Saturday, September 3, 2011

THE HOLIEST OF ALL part II

BY THE REV. ANDREW MURRAY

 AN EXPOSITION OF THE EPISTLE TO THE HEBREWS

THE THEME.
Chapter I: 1-3.
The Glory of the Son in His Person and Work.

THE SON MORE THAN THE PROPHETS.
Hebrews 1: 1-2 God, having of old time spoken to the fathers in the prophets by divers portions and in divers manners, has at the end of these days spoken to us in His Son.

We all know that there are two Testaments the Old and the New. These represent two dispensations, two modes of worship, two sorts of religions, two ways in which God has intercourse with man, and man draws nigh to God. The one was provisional, preparatory, and intended to pass away. What it gave and wrought was not meant to satisfy, but only to awaken the expectation of something better that was to come. The other was the fulfilment of what had been promised, and destined to last for ever, because it was itself a complete revelation of an everlasting redemption, of a salvation in the power of an endless Life.

In both Old and New Testament it was God who spoke. The prophets in the Old, and the Son in the New, were equally God's messengers. God spoke in the prophets no less truly than in the Son. But in the Old everything was external and through the mediation of men. God Himself could not yet enter and take possession of man and dwell in him. In the New all is more directly and immediately divine in an inward power and reality and Life, of which the Old had only the shadow and hope. The Son, who is God, brings us into the very presence of God.

And wherefore was it that God did not, could not, from the very beginning, reveal Himself in the Son? What need was there of these two ways of worshiping and serving Him? The answer is twofold--- If man were indeed intelligently and voluntarily to appropriate God's Love and redemption, he needed to be prepared for it. He needed first of all to know his own utter impotence and hopeless wretchedness. And so his heart had to be wakened up in true desire and expectancy to welcome and the intrinsic value of what God had to give.
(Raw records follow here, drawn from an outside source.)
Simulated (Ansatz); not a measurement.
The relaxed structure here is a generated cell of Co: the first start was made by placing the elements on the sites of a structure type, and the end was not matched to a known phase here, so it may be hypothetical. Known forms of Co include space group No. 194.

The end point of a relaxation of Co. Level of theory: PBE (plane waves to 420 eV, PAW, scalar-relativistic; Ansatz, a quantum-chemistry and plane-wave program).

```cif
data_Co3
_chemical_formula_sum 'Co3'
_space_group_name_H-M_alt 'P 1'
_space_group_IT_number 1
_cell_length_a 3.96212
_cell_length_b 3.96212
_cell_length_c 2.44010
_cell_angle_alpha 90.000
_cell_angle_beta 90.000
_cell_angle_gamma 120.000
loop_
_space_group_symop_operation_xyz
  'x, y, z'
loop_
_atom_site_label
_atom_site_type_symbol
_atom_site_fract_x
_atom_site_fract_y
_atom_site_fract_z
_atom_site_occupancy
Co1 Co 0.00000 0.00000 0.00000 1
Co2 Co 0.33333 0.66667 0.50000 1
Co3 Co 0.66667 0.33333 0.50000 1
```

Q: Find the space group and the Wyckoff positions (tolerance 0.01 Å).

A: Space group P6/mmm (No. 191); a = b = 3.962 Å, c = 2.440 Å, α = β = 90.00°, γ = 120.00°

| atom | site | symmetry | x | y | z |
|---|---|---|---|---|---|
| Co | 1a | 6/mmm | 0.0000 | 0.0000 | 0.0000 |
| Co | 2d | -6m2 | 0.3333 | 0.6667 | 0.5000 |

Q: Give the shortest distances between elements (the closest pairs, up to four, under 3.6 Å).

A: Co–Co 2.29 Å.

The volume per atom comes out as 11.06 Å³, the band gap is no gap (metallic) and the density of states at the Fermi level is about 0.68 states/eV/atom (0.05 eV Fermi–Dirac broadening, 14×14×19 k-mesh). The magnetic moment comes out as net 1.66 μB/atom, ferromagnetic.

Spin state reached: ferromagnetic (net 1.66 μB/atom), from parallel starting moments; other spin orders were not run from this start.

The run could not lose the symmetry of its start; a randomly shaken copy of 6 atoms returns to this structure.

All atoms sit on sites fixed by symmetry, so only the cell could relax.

When God speaks to us in Christ it is as the Father dwelling in the Son. " The words that I say to you, I speak not from Myself, but the Father abides in Me does the works." Just as God's speaking in Christ was an inward thing. So God will still speak to us in no other way. The external words of Christ, just like the words of the prophets, are to prepare us for, and point us to, that inner speaking in the heart by the Holy Spirit, which alone is Life and power. This is God's true speaking in His Son.

It is of the utmost consequence for our spiritual Life that we should rightly understand these two stages in God's dealing with man. In two ways, not in one; not in more than two; in two ways has God spoken.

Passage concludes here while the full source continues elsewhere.